Scripted wrappers for legacy applications, Part 3
We emphasize wrapping existing applications because it's such good engineering. Suppose, as we did in our previous two columns, that you have a command line application that works correctly -- you just want a GUI with the same functionality. The safest way to achieve that is to keep what you have -- the correct, well-exercised command-line application -- and wrap it with a thin GUI.
Even the smallest change requiring a relinking of a compiled application introduces numerous possibilities for error. That's why we so strongly favor a pipe for IPC -- it fits architectures that reuse what you already have.
However, many other forms of IPC can serve in this role. The most important in the Internet age, of course, is a TCP/IP socket connection. Most scripting languages now support networking quite well. One architecture we often use when scripting existing code is C embedded in a computational server and connected to it with simple, networked GUIs. You may remember that the July installment of Regular Expressions mentioned Effective Tcl/Tk Programming as a good read for scripters, even those who don't use Tcl or Tk. In Chapter 7 of that book, authors Michael McLennan and Mark Harrison work out a nice example of this computational service architecture.
What the authors leave unsaid, though, is that their methods are more or less language-independent. Code a computational server in C or Fortran, with a simple protocol for talking to clients. You can then quickly develop client-side GUIs in any language you choose: Perl/Tk, Tkinter, or something more exotic. The point is not to proliferate technologies, but to realize you're free to combine the ones that best suit different requirements of your projects. Use Fortran and PyQt when both are advantageous; teach the two to communicate and you can enjoy the best of two different worlds.

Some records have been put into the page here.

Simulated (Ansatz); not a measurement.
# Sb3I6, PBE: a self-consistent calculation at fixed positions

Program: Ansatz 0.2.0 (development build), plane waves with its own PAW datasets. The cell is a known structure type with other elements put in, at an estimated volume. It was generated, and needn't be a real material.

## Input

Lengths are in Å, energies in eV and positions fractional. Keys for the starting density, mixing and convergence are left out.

Extending a scripting processor
Think about:
print("Hello, world.\n");
That is a Perl script. Suppose you've coded a little C function that logs results to a central database. You want to take advantage of the work you've already done, and somehow have the capability to write:
my_log("Hello, world.\n");
in Perl, and have it do what you intend. You want to extend Perl.
Extension is more specialized than the process management we explained earlier. The first two installments of this series demonstrated tiny working programs that illustrated important functionality available in essentially all modern scripting languages.